For those traveling overseas, you will notice a significant increase in all travel related costs as you attempt to exchange your dollars into the local currency. Also, the cost of many items we import from overseas will be more expensive — from automobiles, to electronic equipment and soon. On the economic front there may be a continued gradual rise in interest rates as our Federal Reserve attempts to keep our Treasury rates competitive for foreign investors who, by the way, now own almost 50 percent of all U.S. government debt*. This will result in rising rates for money markets, certificates of deposits and other savings instruments and should help those on fixed incomes.

 

On the other hand, those who are holding variable rate debt such as personal credit cards, home equity loans, and other loans tied to the prime rate or other variable indexes can expect to see an immediate increase in the cost of their debt. While most of the impact so far has been on short term debt, it is likely that we will begin to see the impact on 15 and 30 year mortgages.

 

Here are some investment recommendations that may help with the effect of a declining dollar:

• Consider including within your fixed income portfolio inflation hedging securities such as TIPs

(Treasury Inflation Protected) bonds and corporate inflation protected notes. Both of these types of bonds have their interest rates tied to changes in the CPI (Consumer Price Index).

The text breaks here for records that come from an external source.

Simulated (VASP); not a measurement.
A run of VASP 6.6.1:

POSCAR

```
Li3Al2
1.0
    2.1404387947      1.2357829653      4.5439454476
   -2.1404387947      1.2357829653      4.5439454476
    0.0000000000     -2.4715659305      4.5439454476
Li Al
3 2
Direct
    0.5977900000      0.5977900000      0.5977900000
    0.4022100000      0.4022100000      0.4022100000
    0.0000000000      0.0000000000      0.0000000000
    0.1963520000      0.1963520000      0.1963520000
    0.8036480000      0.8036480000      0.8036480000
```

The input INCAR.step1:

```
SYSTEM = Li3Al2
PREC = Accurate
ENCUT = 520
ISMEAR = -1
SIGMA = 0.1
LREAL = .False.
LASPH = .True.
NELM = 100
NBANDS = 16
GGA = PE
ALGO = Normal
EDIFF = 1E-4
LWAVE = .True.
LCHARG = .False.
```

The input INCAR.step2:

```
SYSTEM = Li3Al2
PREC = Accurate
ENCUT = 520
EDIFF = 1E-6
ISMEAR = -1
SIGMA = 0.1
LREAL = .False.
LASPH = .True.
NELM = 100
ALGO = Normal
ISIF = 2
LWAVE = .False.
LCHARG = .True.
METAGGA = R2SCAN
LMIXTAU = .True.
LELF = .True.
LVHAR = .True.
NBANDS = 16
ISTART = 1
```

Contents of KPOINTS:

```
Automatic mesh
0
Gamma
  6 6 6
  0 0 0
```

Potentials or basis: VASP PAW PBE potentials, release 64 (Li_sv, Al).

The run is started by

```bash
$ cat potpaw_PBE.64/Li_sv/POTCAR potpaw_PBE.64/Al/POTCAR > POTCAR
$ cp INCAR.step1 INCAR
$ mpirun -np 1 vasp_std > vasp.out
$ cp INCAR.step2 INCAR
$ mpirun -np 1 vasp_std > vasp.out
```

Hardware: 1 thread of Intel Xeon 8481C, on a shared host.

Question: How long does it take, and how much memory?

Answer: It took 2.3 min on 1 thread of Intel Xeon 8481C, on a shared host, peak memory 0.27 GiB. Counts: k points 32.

• Maintain a reasonable exposure to both International stocks and bonds, both of which have benefited recently from the decline in the dollar.

• Consider including within your total portfolio a modest exposure to alternative investments that have

a history of hedging against rising inflation such as gold and precious metals, commodities, and real estate.

 

Remember, investment decisions should be based on your individual goals, time horizons and tolerance for risk.